Laura Graves rides Verdades during the Longines FEI Jumping World Cup Final on April 6, 2019 in Gothenburg, Sweden.
Team USA will be without one of its top equestrians when the Olympic Games Tokyo 2020 kick off later this year. Laura Graves, a 2016 U.S. Olympic bronze medalist in team dressage who is ranked No. 7 in the world, announced this week that her horse Verdades is retiring.
“With the retirement of my longtime partner, Verdades (Diddy), it will no longer be possible for me to pursue a place on the team that will represent the United States in Tokyo,” Graves said in a statement released by U.S. Equestrian. “This decision was not taken lightly, but was made in Verdades’ best interests.”
Verdades is an 18-year-old Dutch warmblood, and he’s been with Graves, 32, for most of that time. Graves and her family discovered the horse through a video when he was just three weeks old, according to a story on the FEI website, and he arrived at her Vermont stable at 6 months old.
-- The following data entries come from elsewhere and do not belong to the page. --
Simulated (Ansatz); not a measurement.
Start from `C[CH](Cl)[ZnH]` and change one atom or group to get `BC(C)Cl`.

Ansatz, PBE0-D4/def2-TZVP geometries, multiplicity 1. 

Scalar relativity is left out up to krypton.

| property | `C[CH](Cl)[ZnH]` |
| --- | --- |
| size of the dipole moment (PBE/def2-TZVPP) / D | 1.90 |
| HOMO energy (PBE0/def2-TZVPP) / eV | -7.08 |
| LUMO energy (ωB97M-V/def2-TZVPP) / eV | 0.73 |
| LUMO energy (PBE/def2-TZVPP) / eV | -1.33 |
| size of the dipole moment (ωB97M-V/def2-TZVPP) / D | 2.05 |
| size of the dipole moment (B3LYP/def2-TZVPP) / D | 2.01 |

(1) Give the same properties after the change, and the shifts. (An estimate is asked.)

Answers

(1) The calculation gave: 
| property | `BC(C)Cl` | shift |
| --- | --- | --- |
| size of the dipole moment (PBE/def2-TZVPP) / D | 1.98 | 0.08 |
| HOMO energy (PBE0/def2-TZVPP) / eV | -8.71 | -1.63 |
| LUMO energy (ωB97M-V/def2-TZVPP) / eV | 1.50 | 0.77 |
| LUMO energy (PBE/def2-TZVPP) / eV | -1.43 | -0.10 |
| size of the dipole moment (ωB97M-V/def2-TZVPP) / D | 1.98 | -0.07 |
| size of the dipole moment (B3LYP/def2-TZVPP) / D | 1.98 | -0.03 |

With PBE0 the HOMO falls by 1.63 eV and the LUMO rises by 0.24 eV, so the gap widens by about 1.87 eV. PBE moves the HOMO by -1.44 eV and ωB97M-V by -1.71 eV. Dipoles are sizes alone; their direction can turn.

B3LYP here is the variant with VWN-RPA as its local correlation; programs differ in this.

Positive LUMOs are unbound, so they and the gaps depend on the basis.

Initially a difficult and ill-tempered horse, Verdades was such a challenge that at one point Graves tried selling him. Instead, she gave it another shot and, under the tutelage of U.S. Olympian Debbie McDonald, they developed into one of the world’s best combinations.
Their breakout came in 2014, when they finished fifth in the grand prix freestyle at the World Equestrian Games.
They went on to win team gold and individual silver the next year at the Pan American Games in Toronto, and then were part of the bronze-medal U.S. Olympic team in Rio while placing fourth in the individual competition. The bronze medal result matched the best finish for Team USA in dressage since 1948.
Since Rio they continued to have success, winning two silver medals at the 2018 World Equestrian Games and reaching the world No. 1 ranking. That made them the first U.S. partnership to hold that position.
With the Tokyo Games nearing, however, Graves decided not to push it.
“I've always promised that I would do my best to listen and make the right choice for him when this time came,” she wrote in an Instagram tribute. “It became clear in recent weeks that he was not going to be able to return to his usual top form in 2020.”
Graves continued: “This horse not only achieved every goal we ever set, but he fulfilled dreams that I never knew I had. Not always the easiest, it was his generous heart and incredible sense of loyalty that made him one of a kind. Every time I sit in his saddle, I continue to feel honored and humble that he allowed me to be his person. We have travelled the world together, many times over and cut our teeth at some the world's greatest competitions.”
Though Graves will not compete in Tokyo, she’s not retiring. She said she’s “very much looking forward to the next chapter of my career with a stable full of young horses.”
The U.S., meanwhile, must fill its three-person dressage team without her. Based on the most recent rankings, the next three U.S. riders are No. 11 Kasey Perry-Glass, riding Goerklintgaards Dublet; No. 20 Adrienne Lyle with Salvino, and No. 27 Shelly Francis with Danilo.